For maximum effect, read this review three or four times.
Not to be duped by duplication, Jamie Madrox uses the ability to clone himself to assign liaisons to travel the world and acquire new skills.
Sure, he does now, but that wasn't always the case. Originally introduced in an issue of Fantastic Four, Multiple Man was an absolutely nothing character until Peter David took a shine to him while writing X-Factor. He pushed Jamie's powers in new ways, and gave him an actual personality, pulling the character off the D-list and up to the... well, not the A-list, certainly, but definitely at least C+ or B-. Nearly everything about Madrox other than the "there used to be only one of me, but now there are two!!" gimmick came from the pen of Peter David.

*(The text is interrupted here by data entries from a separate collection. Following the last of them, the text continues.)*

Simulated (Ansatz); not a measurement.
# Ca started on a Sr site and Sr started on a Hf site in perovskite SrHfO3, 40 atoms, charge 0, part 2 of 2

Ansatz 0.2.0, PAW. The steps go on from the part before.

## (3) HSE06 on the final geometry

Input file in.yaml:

This figure shows Multiple Man in his '90s X-Factor costume -
his original suit was designed by his farmer parents, and allowed him to control his powers (though they never told him that, and then they were killed by a tornado). Though X-Factor's team look was optional, Jamie opted to go with the same blue and yellow as everyone else - though he often wore a trenchcoat over it. The coat is that one mold they have, but the arms are new. Why? Uh, dunno. Beneath it, we get a plain body in dark navy blue with some random yellow elements painted on.
Even before he was interesting, Jamie's powers were to make copies of himself - in fact, creator Len Wein originally wanted to called him "Zerox," rather than "Madrox," but Roy Thomas (who was editor-in-chief at the time) was smart enough to head that one off before the inevitable lawsuit. A decade ago we spitballed ideas of how he could work as a toy, but Hasbro kept things simple: alternate heads.
Multiple Man's costume had a tight cowl with an X in a cirle on the forehead, and two of the heads do indeed get that - the one he's wearing in the tray has an unhappy frown, while the first alternate has a little bit of a smirk (probably trying to keep from laughing while he plays a prank on somebody). His third head is uncowled, revealing his hair - it's not quite
the Billy Campbell 'do he had in the '90s, but rather a more modern look that dares ask the question, "what if John Mulaney and John Cena had a baby?" Getting three heads is nice, because it will allow army-builders like our own Rustin Parr to buy multiple figures and have them all look unique in the display - as long as you don't mind having a bunch of spare BAF pieces hanging around.
The Build-A-Figure for this series is Apocalypse,
and Multiple Man comes with the big guy's right leg. It's just a shame Apoc doesn't have any wepaon or anything he uses multiples of, so that could have been included here and not left overeager double-dippers with parts they can't use.
Three heads are better than one, but imagine if Hasbro had gone HAM on the idea, including a new Madrox head with every figure in this series, each with a different expression or haircut. That would have been unbelievable! As it is, we're going to need more X-Factor uniforms now.